Supporting Barack Obama to the White House

<se vote for Obama on Tuesday. As a Carl, I know how hard it can be to take ten minutes out of your busy schedule. As an Obama supporter, I know that Senator Obama has the right policies, the right experience, and judgment to usher in a new American era.

Minnesota votes Tuesday along with 21 other states. Minnesota uses a caucus system. Students can vote in the Democratic Caucus at the Northfield Middle School. Students for Obama will be arranging transportation to and from the middle school. The caucus starts at 6:30

Every voter needs to get to the caucus. Every delegate is a struggle and every delegate counts. A good showing in Minnesota will make a difference. A great showing, like Obama’s win in South Carolina can help even more because Minnesota doesn’t stop counting support at fifty percent. Candidates earn a share of Minnesota’s delegation proportional to their support on Caucus day. Even one delegate at the national convention may matter this year with two strong campaigns.

If you support Obama, get fired up and ready to go. Make sure your friends plan on caucusing and go together. Votes on Tuesday could choose the next administration and the direction that we take for the next eight years. We need more than just our supporters; we need independents and republicans, democrats of all stripes. If you’re undecided or think you just will not vote on Tuesday, please reconsider. Watch some speeches and check out what the campaigns are about. On you can find position papers, community blogs, and videos of speeches, debates, and town hall meetings. This campaign is its supporters. When you caucus on Tuesday bring a few friends. Talk about why you support Barack or why you think we need change, or simply your hope for a better tomorrow.

In the fall Democrats are going to need a leader who can organize the country around what unites us so we can win the White House. Then the President will need that organization and drive to work for our goals. Change does not happen spontaneously; change requires hard work and long-term engagement. As an organizer, Obama understands that change will also take national service, which he plans on expanding and rewarding with a free ride at any state university.

Obama has demonstrated the courage to speak truth directly to those who need to hear it, the courage to organize on the streets of Chicago, and the courage to unite the country around solving our problems. Leading a unified, inspired Democratic Party in the fall will let Obama unify and inspire the country in the White House. Unity isn’t about compromising on core positions: it’s about winning a huge mandate for change. Unity will foster change because unity inspires hope. Hope inspires action. Americans are tired of divisive politics and we have a once-in-a-generation chance to reject the politics of cynicism in favor of real change. The more definitive the refutation of dirty politics, the more politicians will respond.

The government needs to function better than it did under Bush, but it also needs to be more transparent so America can’t be hoodwinked again. Lobbyist reform will take time, but will be sped by more voters claiming their share of power. Barack Obama has had the courage to fight for transparency and ethics laws in Illinois. He had the backbone to fight to expose lobbyist bundling in the U.S. Senate.

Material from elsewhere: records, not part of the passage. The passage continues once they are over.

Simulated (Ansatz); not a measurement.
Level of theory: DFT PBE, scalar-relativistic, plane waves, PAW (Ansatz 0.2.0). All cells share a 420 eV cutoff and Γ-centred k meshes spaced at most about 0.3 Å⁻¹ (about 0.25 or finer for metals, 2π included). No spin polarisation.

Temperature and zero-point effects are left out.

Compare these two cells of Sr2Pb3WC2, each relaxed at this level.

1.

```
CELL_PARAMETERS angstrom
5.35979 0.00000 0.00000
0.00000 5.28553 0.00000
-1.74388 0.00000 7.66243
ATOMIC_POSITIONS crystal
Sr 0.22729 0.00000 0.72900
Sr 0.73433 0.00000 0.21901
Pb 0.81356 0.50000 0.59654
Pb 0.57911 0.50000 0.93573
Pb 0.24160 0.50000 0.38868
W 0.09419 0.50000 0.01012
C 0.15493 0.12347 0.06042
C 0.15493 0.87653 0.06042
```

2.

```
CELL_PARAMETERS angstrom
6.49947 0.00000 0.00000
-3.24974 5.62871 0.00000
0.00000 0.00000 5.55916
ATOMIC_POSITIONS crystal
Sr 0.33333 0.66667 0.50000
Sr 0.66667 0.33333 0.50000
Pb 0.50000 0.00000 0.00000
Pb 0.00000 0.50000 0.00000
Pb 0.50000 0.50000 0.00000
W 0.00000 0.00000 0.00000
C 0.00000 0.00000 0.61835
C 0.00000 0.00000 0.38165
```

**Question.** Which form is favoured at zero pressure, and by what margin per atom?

Barack is a humble man whose judgment and experience are exactly what we need now. We need a clean break with the Bush Administration, and Barack Obama is the only candidate who had the judgment to oppose the invasion of Iraq at the time. He wasn’t intimidated into silence by Republican attack ads in a time when the war was popular. He wasn’t afraid to tell voters the truth though it was an unpopular position. We need the government to earn back the people’s trust. Consistently, Barack tells voters where he stands even though the crowd may not want to hear the truth. Senator Obama went to Detroit to lay out his plan to increase fuel efficiency, not an environmental group.

Playing the same Washington game with the same players over and over again has gotten us nowhere. An Obama presidency will be marked by innovation and a dedication to getting results. The emphasis on organization and community network development over the course of this campaign is not a mistake. It is the reaches of a true grassroots movement. The Obama campaign is calling simply for an era of honesty in government, in trustworthiness, and openness to prove it. Poverty is still widespread, the earth still warms, the violence in Iraq still simmers, and our economy is in trouble. These are enormous problems, but what concerns me is smallness of our politics. Washington can solve these problems; we just need to make sure Washington responds to the people. Luckily, the solution is that the people demand that regard.

It’s important that the Democratic nominee be able to articulate sharp differences between ideas, but it’s more important those contrasts presented honestly. The contrasts will be sharper if the Democrat’s campaign has not taken any PACs and lobbyist money. Change has to come from the people, and this year people seem to be waking up. The government has to be responsive to those people. Change will come from the electoral victories and the tone the campaign sets, but it doesn’t end there. There is a huge amount of work to do in Washington and none of it will be easy. We’re going to need someone who has stood up for others his entire life.

This year turnout has been remarkable. Turnout in Iowa almost doubled participation from the 2004 caucus, and in South Carolina more people voted for Obama last Saturday than voted for all candidates combined in 2004. We are smashing turnout records across the country. People are standing up to change our country. Now is your chance to lead; your first goal is to get more supporters to the caucus.